17/11/2009

By Chris McDonald, Head of Group sales for AA Warranty

If you’re looking to cut back on your company car costs in the current economic climate, your best option could well be to look at a mixed fleet approach. In this article we will discuss the benefits of utilising mixed fleet solutions to both a firm and its employees.

Often employers plump for the easy option of using a one size fits all strategy. But where a company car might be the right decision for one employee, cash allowances or staff car ownership might yield better value for money for both a business and its individual employees.

One of the benefits of having a company car is that it’s a requirement that they all have a sufficient warranty in place, and this means the driver can be safe in the knowledge that at least if their car breaks down any costs or replacement parts needed are covered in their warranty.

To determine the most suitable company car options, firms need to look at factors such as a person’s mileage, tax rate and role within the business, as well ason dioxide emissions.

A mixed fleet approach, put together properly can typically save a business around £1,000 a year per car, if not more. It can also benefit staff financially as good as, if not better than a single company car approach.

Companies that rely primarily on a grey fleet should look at the mileage that their employees are driving, as grey fleets tend to be made up of older vehicles, so it’s more likely that they are less fuel efficient than newer vehicles in a company owned fleet. So as well as driving up fuel costs, this could leave businesses struggling to meet their environmental commitments.
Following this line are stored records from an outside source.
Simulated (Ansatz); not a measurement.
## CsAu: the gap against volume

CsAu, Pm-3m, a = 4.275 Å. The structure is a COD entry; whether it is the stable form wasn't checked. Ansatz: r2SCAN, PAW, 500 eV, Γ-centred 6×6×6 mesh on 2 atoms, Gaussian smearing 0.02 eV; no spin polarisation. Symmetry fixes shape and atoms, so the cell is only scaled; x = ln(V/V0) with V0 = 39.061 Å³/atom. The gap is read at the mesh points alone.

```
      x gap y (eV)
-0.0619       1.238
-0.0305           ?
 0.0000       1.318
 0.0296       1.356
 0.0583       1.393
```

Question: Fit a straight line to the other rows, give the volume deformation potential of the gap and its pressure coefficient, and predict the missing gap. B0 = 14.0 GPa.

Another key issue when considering the cost effectiveness of grey fleets is that they are usually run and maintained by the employee. If this is done at the rate set by the HM Revenue and Customs authorised mileage allowance of forty pence a mile for the first ten thousand miles and twenty five pence thereafter, then any journey of over eighty miles a day becomes uneconomical.

If businesses want to build up a pool of cars for their staff, it’s a good idea to look at single badge arrangements, where all vehicles are sourced from one supplier, as this is an effective way of ensuring a firm gets a better deal on their cars.

Another popular option is fuel cards, which allow employers a way out of the lengthy process of sorting through receipts and reimbursing drivers. It allows company’s to compare mileage against fuel consumption for both vehicles and drivers, giving them access to a range of statistics when looking at mileage and fuel consumption.

In turn, these findings can be fed into the analysis of a vehicle’s lifetime performance cost calculations — something which firms need to look at to see exactly how much their company car provision is actually costing them.

The cost calculations of a vehicle’s lifetime performance take into account the purchase price of a vehicle compared with its residual value of the car at the end of its contract period, it also allows fleet operators to look at insurance, maintenance and servicing costs.

“A mixed fleet approach can take into account all of these factors. It’s important that businesses come up with the right solution for their staff as well as themselves, as choice of car is often important for attracting and retaining high-quality staff. To balance this against the cost effectiveness for the business, it’s important that the route a company chooses is the right one.

“For companies to cut costs on their company cars they need to avoid being complacent and look into all of the options available to them which will reduce their outgoings, and acknowledge that a mixed fleet approach is probably the most economical solution for them.”